Democrats are becoming resigned to the inevitability of a Trump administration. Are the progressives among them at least cautiously optimistic about the major gains that could be made in all the areas where Trump is "to the left" of Crooked Hillary? These include:
- Cleaning up corruption
- Ending the revolving door between lobbying and working for the government
- Trade, tariffs, bringing back manufacturing base
- Anti-interventionism, especially in Middle East
- Detente with Russia
- Leaving major entitlements alone
You'd think that the re-alignment under way would bring most of the progressive Democrats over to the Trump side, even if they didn't accept the label Republican or indeed vote for any other R aside from Trump. Hillary and the Establishment Democrats are simply too "far right" on all of these major issues, and are not any better on issues where Trump is not worlds apart from Clinton, such as climate change and environmental policy. (All of the enviro-inspired DNC platform items were squashed in committee by the Clintonites.)
Trump will get about 20% of the Bernie primary voters, but something tells me most of them would not identify as "progressive". What about the Bernie sympathizers who do identify as progressive?
There are a handful of exceptions like Slavoj Zizek and Michael Tracey (cautiously optimistic), and Cassandra Fairbanks (Bernie-to-Trump supporter), but for the most part the progressives are striving to distance themselves from Trump -- and therefore, from the issues where he commands the high ground over the Dem Establishment.
Jordan Chariton and Emma Vigeland from The Young Turks: Politics, the regular Young Turks crew, David Sirota, Rania Khalek, Nomiki Konst, etc. -- I've looked into where they're at, and their general response is embarrassment. They're embarrassed that Trump and the Trump supporters now own their pet issues.
For awhile, they tried to deny that their issues were now Trump's issues, like maybe he wasn't really going to gut NAFTA, or terminate the program of regime change, or demote Saudi Arabia from high-ranking ally to hostile terror state. By now they've accepted that he means to do those things.
Now they're in the bind of a teenager who thinks they're cooler than everyone else, who suddenly learns that their parents are really into the same music they are -- and worse, the prole neighbors are into their favorite bands too! They can no longer maintain their counter-cultural affectation by railing against the TPP, protesting against pointless wars in the Middle East, and decrying how mega-donors and Wall Street lobbyists control the White House.
So just like the try-hard teenager who frantically searches for a new band that their parents and neighbors haven't heard of, suddenly the progressives are 100% focused on climate change, environmentalism, and specifically the Dakota Pipeline and the protests there. Finally, a set of issues where Trump -- and those lowly Trump supporters -- are nowhere to be seen! At last we can relax together in our little progressive purity circle and resume our counter-cultural poses against President Drumpf and his anti-progressive environmental policies.

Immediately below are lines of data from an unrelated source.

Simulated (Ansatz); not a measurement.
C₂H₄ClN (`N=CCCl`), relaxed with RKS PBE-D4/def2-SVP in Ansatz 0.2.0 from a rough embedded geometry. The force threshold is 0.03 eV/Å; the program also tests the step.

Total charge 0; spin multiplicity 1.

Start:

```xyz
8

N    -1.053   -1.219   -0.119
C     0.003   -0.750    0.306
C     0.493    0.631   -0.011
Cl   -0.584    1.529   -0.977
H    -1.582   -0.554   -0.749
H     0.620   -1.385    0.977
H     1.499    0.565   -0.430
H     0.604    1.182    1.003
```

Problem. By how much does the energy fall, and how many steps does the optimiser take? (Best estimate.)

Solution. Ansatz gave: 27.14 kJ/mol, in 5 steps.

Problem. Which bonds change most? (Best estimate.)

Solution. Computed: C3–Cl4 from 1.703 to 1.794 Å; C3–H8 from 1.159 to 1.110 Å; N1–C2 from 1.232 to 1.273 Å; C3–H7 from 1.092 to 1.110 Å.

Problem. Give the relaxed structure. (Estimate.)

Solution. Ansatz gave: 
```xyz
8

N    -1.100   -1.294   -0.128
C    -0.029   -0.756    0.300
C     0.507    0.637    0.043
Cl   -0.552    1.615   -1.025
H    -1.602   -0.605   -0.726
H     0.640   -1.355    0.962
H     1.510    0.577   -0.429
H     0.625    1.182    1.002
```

The fact that just about all of these people are converging on the same solution, without any of them orchestrating it or handing out talking points (or even commenting on it), shows that it springs organically from the mindset of the average progressive.
If their mindset were concerned with certain issues, they would at least be cautiously optimistic. "Sure, Trump may not be great on environmentalism, but at least we're finally going to see an end to NAFTA. Awesome sauce!" They would be treating him as a strategic ally rather than a 100% fellow traveler, but not as an enemy.
No: it turns out their main concern was affecting a counter-cultural persona for status points within their peer group of professional progressives. If the Trump movement champions the existing set of pet topics for progs, they will simply dump them and pick up a new set that the Trumpians will not touch with a 10-foot pole. Right now that means hardcore environmentalism, but if Trump takes that up, too, they'll drop that as well and move on to yet another topic, like opening the prisons -- let's see Mr. Law-and-Order take over that policy.
No matter what, the over-arching stance toward Trump is that he is the enemy, and can never be a strategic ally. These people are not interested in achieving goals, which will usually require allying with others who share those goals, but in maintaining (counter-)cultural purity. It's not ideological purity, else they'd be in the cautiously optimistic mindset.
This divide is longstanding within the progressive / activist / radical world. The most recent polemic to highlight the divide and tell the persona-obsessed side to either wake up or GTFO, was Social Anarchism or Lifestyle Anarchism: An Unbridgeable Chasm by Murray Bookchin (1995). He was an old-school left-anarchist whose goal was organizing federations of workers' councils, while the '90s flavor of anarchist was more concerned with living the change you want to be.
That meant: Don't work for The Man, don't associate with non-revolutionaries (sheeple), follow a radical diet (vegetarian or vegan), and so on and so forth. It was therefore a movement focused on purity of daily routines and rituals, sealed off from the polluting normal world, akin to the Essenes during the time of Jesus. They changed absolutely nothing, and neither will today's persona progressives, although they might at least leave behind some equivalent of the Dead Sea Scrolls.
Back in the '90s, it was understandable if neither kind of radical or progressive wanted to support a major political party or candidate. Who was there? Now that Trump is offering them so many of the policies that they have been clamoring for over the last 20-30 years, they can no longer claim that both major party candidates for president are the enemy, and equally so.
Something tells me that if Murray Bookchin were alive today, he would be strategically supporting Trump like Zizek is, without being a hardcore fan of course. Although Zizek is Slavic (pro-Trump) and Bookchin was Jewish (anti-Trump), so perhaps not.
At any rate, I think the progs' gut-level reflex to demonize a Republican president will make them even more irrelevant in the near-to-middle term. For awhile it looked like they might stage their own takeover of their party, akin to the Trump movement taking over the GOP. Then in future elections we would have something like Bernie vs. Trump -- a worthy fuckin' adversary, for both sides.
But if the progs' main goal was just to pose as counter-cultural superiors, they will flee into the desert since the Trumpians have taken over their supposed major issues. In the desert, they will complain about increasingly more radical and off-putting topics, to ensure that the normies never ideologically overlap with them ever again.
Rather than the corporate globalist elitists getting shoved out of the Democrat party, they will more fully take it over. Bernie himself has already surrendered long ago and shilled for everything he stood against. The next tier down are abandoning their major issues entirely. Taking their cues from what the professional progs are doing, the grassroots progs will do anything to keep Trump framed as the enemy. There will be no base for progressive policies in the Democrat party.
That's not to say that it'll stay that way forever -- maybe just 30-40 years, like the original Progressive Era when the Republicans dominated the White House. During that time, the Democrats were still dominated by Tammany Hall -- only when the corrupt Establishment lost a fight against FDR did it disappear.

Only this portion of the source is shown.